I have a number of large data frames that have the following basic format, where the final two rows are a mean (d) and standard deviation (e) - although these are calculated elsewhere.
a b c
a 4 3 4
b 3 2 6
c 2 1 8
d 3 2 6
e 1 1 2
I would like to create an iterative function that converts each raw data point into a z-score via the mean and sd value in d and e per column. The formula I would like to apply is ((x-mean)/SD).
The result would be the following:
a b c
a 1 1 1
b 0 0 0
c -1 -1 -1
I don't mind if this is added to the end, created as a new dataframe or the data is converted.
Thanks!
Here is one approach, note that I do not use the mean/sd provided in the data but re-calculate it on the fly.
Also note that usually the data should be in a tidy data representation, which in your case would mean that a, b, c would be in columns and then mean/sd would be either calculated on the fly or be in a separate column (note that this would reshaping the data, not shown here).
# your input data
raw_data <- data.frame(
a = c(4, 3, 2, 3, 1),
b = c(3, 2, 1, 2, 1),
c = c(4, 6, 8, 6, 2),
row.names = c("a", "b", "c", "d", "e")
)
raw_data
#> a b c
#> a 4 3 4
#> b 3 2 6
#> c 2 1 8
#> d 3 2 6
#> e 1 1 2
# remove the mean/sd values
data <- raw_data[!rownames(raw_data) %in% c("d", "e"), ]
data
#> a b c
#> a 4 3 4
#> b 3 2 6
#> c 2 1 8
# quick way to recalculate the values
means <- apply(data, 2, mean)
means
#> a b c
#> 3 2 6
sds <- apply(data, 2, sd)
sds
#> a b c
#> 1 1 2
z_scores <- apply(data, 2, function(x) (x - mean(x)) / sd(x))
z_scores
#> a b c
#> a 1 1 -1
#> b 0 0 0
#> c -1 -1 1
Created on 2021-01-07 by the reprex package (v0.3.0)
Edit / Full Code
The following code is a bit longer but most of it is spent on getting the data into the right (long/tidy) format.
If you have any questions, feel free to use the comments.
Note that the tidyverse is really helpful, but might need some time to get used to. The code used here is mostly dplyr (included in the tidyverse).

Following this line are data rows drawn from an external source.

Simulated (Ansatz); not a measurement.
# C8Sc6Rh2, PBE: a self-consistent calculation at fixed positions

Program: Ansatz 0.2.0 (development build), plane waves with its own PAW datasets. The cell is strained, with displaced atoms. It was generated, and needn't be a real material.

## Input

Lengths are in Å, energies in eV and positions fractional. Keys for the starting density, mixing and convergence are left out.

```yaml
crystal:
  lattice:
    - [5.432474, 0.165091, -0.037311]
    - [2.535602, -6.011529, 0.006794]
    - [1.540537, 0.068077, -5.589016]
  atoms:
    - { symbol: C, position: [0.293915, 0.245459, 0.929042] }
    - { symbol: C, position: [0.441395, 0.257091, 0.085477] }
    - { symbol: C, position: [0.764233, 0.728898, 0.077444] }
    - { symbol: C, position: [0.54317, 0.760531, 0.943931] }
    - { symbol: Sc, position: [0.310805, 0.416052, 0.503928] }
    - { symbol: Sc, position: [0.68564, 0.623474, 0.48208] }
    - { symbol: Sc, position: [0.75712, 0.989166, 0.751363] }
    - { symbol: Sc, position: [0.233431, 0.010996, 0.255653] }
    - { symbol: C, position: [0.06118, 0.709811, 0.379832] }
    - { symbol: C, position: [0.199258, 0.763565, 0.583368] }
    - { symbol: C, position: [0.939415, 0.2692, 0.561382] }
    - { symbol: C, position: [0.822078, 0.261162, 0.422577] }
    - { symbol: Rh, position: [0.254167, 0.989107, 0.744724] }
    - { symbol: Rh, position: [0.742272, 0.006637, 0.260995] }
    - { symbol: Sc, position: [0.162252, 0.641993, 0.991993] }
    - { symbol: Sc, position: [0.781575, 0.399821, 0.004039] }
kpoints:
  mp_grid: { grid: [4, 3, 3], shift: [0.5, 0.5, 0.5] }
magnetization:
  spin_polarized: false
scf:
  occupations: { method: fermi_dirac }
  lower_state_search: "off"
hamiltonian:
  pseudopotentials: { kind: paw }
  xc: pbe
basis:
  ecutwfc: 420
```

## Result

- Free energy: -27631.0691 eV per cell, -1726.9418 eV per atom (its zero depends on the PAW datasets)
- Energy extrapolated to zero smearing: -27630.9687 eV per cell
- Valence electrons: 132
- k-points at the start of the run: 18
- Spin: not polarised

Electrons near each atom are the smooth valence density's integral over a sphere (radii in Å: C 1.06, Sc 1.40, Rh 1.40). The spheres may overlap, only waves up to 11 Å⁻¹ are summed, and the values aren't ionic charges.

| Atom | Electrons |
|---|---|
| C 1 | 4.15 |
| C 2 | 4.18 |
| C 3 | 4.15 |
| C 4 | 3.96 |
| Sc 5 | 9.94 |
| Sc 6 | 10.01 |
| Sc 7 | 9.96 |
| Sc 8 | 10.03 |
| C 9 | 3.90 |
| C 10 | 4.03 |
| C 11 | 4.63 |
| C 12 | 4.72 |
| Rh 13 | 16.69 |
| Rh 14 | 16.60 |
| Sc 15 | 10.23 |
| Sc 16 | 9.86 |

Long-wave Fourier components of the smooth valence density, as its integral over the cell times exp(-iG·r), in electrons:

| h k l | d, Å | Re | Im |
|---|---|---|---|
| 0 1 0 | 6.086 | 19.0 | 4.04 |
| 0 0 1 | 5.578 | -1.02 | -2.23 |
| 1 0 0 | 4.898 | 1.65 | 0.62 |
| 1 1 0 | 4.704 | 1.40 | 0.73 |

If you understand the functions: %>% (pipe), group_by(), mutate(), summarise(), and pivot_longer/wider() you got everything.
library(tidyverse)
# use your original dataset again
raw_data <- data.frame(
a = c(4, 3, 2, 3, 1),
b = c(3, 2, 1, 2, 1),
c = c(4, 6, 8, 6, 2),
row.names = c("a", "b", "c", "d", "e")
)
### 1) Turn the data into a nicer format
# match-table how to rename the variables
var_match <- c(d = "mean", e = "sd")
# convert the raw data into a nicer format, first we do some minor changes
# (variable names, etc)
data_mixed <- raw_data %>%
# have the rownames as explicit variable
rownames_to_column("metric") %>%
# nicer printing etc
as_tibble() %>%
# replace variable names with mean/sd
mutate(metric = ifelse(metric %in% c("d", "e"),
var_match[metric], metric))
data_mixed
#> # A tibble: 5 x 4
#> metric a b c
#> <chr> <dbl> <dbl> <dbl>
#> 1 a 4 3 4
#> 2 b 3 2 6
#> 3 c 2 1 8
#> 4 mean 3 2 6
#> 5 sd 1 1 2
# separate the dataset into two:
# data holds the values
# data_vars holds the metrics mean and sd
data <- data_mixed %>% filter(!metric %in% var_match) %>% select(-metric)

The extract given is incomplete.